In our book we attempt to systematically survey seven sets of comparison between the religious (admittedly limited to the Judeo-Christian Bible) and the sports-world responses to concepts such as belief, sacrifice, work, relics, pilgrimages, competition, and redemption. In each case, we provide the textual and theological underpinning of these concepts, their centrality for the Judeo-Christian tradition (with obvious points of difference between the two religious traditions), their significance in various athletic activities and the ethos that underlies them, and the contemporary interpretations that were undertaken by the likes of Augustine and Calvin on one end of the spectrum, all the way to Karl Marx and Max Weber on the other.


What becomes clear from our perspective is the fact that previous approaches to the relationship between religion and sports—the historical, sociological, economic, and psychological/personal—fall short of the profound appreciation that these two cultural phenomena aren’t reducible to each other. Without a reductionist methodology at work, the idea that the one (religion) is (logically or chronologically) prior to the other (sports) makes little sense; likewise, the idea that one of these cultural institutions (structurally or linguistically) depends on the other is too simplistic. Instead, we offer a more nuanced and rich intermingling of these phenomena within the context of contemporary capitalist culture. Once understood culturally and in terms of the reality of postsecularism, certain apparent confusions or puzzling survey results can be more fruitfully understood. 
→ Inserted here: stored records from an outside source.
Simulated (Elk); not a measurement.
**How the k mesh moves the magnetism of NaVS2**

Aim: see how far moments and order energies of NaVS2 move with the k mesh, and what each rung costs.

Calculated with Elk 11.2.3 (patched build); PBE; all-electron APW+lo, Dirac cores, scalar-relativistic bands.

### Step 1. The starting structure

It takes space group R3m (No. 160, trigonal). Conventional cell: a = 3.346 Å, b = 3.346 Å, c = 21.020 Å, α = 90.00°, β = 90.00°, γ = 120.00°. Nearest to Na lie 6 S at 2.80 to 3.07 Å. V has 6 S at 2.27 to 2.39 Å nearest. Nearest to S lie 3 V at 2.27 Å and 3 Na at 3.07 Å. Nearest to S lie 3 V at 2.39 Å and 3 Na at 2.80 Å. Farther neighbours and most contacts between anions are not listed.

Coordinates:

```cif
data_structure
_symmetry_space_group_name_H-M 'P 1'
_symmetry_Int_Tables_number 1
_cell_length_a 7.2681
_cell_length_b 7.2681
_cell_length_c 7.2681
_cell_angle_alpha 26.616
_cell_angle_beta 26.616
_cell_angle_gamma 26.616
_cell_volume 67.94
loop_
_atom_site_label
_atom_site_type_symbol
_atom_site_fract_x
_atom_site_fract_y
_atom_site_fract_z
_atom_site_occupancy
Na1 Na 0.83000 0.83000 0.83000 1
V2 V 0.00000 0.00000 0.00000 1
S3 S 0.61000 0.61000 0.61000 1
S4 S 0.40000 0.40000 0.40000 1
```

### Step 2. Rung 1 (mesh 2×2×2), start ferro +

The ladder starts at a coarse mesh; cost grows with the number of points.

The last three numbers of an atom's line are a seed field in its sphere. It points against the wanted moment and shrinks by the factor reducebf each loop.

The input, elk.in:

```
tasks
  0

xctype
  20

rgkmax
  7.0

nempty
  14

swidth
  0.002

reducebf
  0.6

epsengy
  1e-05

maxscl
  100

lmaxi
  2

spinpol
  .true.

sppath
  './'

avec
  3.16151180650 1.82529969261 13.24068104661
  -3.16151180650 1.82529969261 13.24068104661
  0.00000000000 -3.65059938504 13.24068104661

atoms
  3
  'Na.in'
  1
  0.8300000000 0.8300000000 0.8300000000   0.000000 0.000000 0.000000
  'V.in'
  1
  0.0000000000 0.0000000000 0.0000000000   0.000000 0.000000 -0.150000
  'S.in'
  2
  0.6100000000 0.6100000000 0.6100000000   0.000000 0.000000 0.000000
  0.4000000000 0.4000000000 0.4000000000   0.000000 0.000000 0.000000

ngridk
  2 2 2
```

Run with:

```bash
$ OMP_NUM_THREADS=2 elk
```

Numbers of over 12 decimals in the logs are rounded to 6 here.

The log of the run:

We can go to church on Sunday early enough to be able to go to the stadium later; we can feel the camaraderie of fellow congregants just as strongly as our fellow fans (and vice-versa). We can love our team and its quarterback this Super Bowl without having blasphemed Jesus. If anything, the one practice and set of rituals informs the other, and we import from one context to the other almost seamlessly. There is always room at the inn and all are welcome under our expanded (revival and sports) tent.